How to make the best of a late night flight

 

 

David Whitley departs Washington DC at 10.30pm, and hits upon a strategy for making the best of the day before

 

It’s difficult to know what to do before a late flight. Planes that take off long after darkness has fallen are something of a nuisance. This is largely because you have to check out of your hotel way before you need to go to the airport.

It creates a series of problems. None are massive, but all are slightly annoying. First, you’ve got your bags to deal with. You really don’t want to lug them around with you all day, but leaving them at the hotel means you have to traipse back to the hotel before going to the airport. You can’t venture too far from the hotel, sadly.

Then there’s the issue of getting horribly hot and sticky all day before having to sit on the plane in grim, sweaty clothes that needed a change hours ago.

It took a trip to Washington DC for me to work out the solution to this problem. Washington Dulles Airport is 26 miles west of the city. There’s no direct train link, so getting there from the city either involves an almighty faff with buses, trains and interchanges or an unpleasantly expensive taxi ride. If the fare comes in under $60, you’ve got very lucky.

So on my last night, I decided to test a theory. Would it be possible to hire a car for the day from somewhere near the hotel, then drop it off at the airport? And if so, how much would it cost?

The good news? It is possible. The bad news? It cost $81 including a SatNav or $66 without. That’s quite pricy for getting to the airport – especially if you have to top up on fuel before dropping the car off.

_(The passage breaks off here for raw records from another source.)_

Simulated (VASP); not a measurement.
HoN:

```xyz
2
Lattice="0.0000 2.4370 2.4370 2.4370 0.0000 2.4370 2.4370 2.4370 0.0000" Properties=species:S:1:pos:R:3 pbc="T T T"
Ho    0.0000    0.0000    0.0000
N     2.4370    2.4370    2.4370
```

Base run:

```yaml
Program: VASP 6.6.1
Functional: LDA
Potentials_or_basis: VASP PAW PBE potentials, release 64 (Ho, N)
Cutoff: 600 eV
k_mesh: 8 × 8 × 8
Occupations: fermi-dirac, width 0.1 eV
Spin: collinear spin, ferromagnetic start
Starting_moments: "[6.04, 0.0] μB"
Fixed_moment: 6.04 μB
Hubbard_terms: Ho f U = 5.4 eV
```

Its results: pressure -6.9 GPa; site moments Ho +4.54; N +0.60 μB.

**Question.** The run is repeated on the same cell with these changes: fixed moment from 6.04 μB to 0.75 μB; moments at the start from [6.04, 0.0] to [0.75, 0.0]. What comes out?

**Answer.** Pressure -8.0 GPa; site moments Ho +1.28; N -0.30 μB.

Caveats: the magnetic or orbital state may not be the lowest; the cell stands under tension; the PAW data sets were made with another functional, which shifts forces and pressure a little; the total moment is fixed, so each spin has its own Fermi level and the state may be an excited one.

But when the flight’s at 10.30pm, it’s not about just getting to the airport. It’s about getting to the airport after spending the day visiting things that would be tricky to get to by public transport. I could have a proper explore, go to the Arlington National Cemetery, Mount Vernon, the Frederick Douglass National Historic Site or frankly wherever else I wanted within a reasonable driving distance.

That suddenly makes financial sense – it’s a transfer to the airport AND a day tour round things I wouldn’t otherwise get to. Hell, I could have just spent the day in a theme park had I wanted to.

There was also no need to get back to the hotel – I had my luggage in the boot and could get at it all any time I wanted to. And the most crucial things in there were swimming trunks, goggles and a towel.

The second strand to the genius plan involved a little online research the night before. Guidebooks, largely for good reason, don’t make a habit of listing public swimming pools that are quite near the airport. But a quick Google Maps search located a couple. And, at about six o’clock following a long, roasting hot day walking around in the sun, I went for a swim at a particularly unremarkable leisure centre.

A shower afterwards, a change into the clothes I planned to wear on the plane, and the issue of flying for seven hours in sweat-caked pants and a stinking shirt was neatly dealt with. An air-conditioned drive to the airport, and air-conditioning once in the airport. Beautiful.

This tactic won’t work everywhere of course – I really wouldn’t fancy trying to drive to the airport in Bangkok, for example. But it’s certainly worth considering – and can turn a problem into an opportunity.